Asked about the Academy’s “inclusion standards,” which basically say that a given film will not be eligible for Oscars unless the cast and crew are seriously and specifically diverse (i.e., no films like Ordinary People ever again), Academy CEO Bill Kramer has been quoted by The Hollywood Reporter‘s Scott Feinberg as follows:

“We don’t want to legislate art” — HE says bullshit. “That’s not what this is about” — ditto. “We want filmmakers to continue to make the films they want to make” — bullshit. “I’m very happy to announce that the best picture nominees from this past year all would have qualified under our inclusion standards” — terrific! “At the all-member meeting we’ll be talking more about that because that’s a big point of discussion for our members, and we want to be very clear that we don’t want this to be onerous or punitive — we want this to be collaborative” — bullshit.

The Academy’s inclusion standards are a form of institutional terror or, if you will, paranoid, watch-your-back virtue signalling. Because if you don’t support the inclusion standards 100% and with all your heart and soul, you’re either an out-and-out racist or a closeted one.
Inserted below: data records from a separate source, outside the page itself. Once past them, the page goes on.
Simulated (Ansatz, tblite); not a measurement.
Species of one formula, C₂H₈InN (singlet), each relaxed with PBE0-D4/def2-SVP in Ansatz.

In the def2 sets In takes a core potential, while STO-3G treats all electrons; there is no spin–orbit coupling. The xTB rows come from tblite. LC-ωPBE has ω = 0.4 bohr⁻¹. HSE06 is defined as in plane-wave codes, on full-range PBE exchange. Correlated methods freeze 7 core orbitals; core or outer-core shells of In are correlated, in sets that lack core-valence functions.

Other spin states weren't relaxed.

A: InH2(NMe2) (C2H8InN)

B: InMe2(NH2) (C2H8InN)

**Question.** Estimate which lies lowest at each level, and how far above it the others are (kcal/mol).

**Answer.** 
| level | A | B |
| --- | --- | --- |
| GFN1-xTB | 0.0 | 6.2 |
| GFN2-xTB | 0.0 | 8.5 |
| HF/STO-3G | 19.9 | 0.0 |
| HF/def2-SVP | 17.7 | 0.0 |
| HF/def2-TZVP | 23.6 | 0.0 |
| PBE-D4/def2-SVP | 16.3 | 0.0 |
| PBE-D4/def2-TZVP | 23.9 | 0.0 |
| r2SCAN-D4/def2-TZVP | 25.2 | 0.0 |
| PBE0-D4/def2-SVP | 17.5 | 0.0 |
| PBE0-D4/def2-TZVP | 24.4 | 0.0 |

Awards Daily‘s Sasha Stone, posted this morning (8.26): “A friend of mine called the way the Oscars featured almost all Black performers and presenters as a ‘new kind of blackface.’

“The Academy is 80% white. America is just under 60% white. America is also 95% heterosexual. Americans believe in God by about 80%. These stats are starting to shift, no doubt. GenZ tends to be the generation that is more LGBTQIA, less religious, and more ‘woke’ for sure. But we’re still talking about the minority pop, not the majority.

“The Oscars can’t draw the majority because they are singularly obsessed with their outward image, as with most of the top 1% that runs Hollywood. They have almost ceased being able to tell good stories and now much find ways to tell good stories under the thumb of fundamentalism. It is wrong to police art in this way, and I don’t care what Twitter thinks about that. It is simply the truth, proven century after century. Dogmatic art is not art — it’s propaganda.

“Executives are deathly afraid of being called out for racism. It is bad press they don’t believe they can afford with an army of Orwellian Children Spies breathing down their necks. The Oscars, and much of the films that will pass their required standards, reflect the paranoia in the white community, not the actual power in that community. In other words, how much of it is simply ‘virtue signaling,’ and how much of it is actual change? And if it is change, what is it changing exactly?

“Yes, they are trying to legislate art. All the executives at all studios who make content are legislating art. They’re forcing artists to reflect a specific ideology that serves their newfound religion and gets them off the hook. Remember, the people at the top who hold power are still the same — across all institutions of power in this country. They are, therefore, allowing marginalized groups to be presented as proof that they are prioritizing activism.”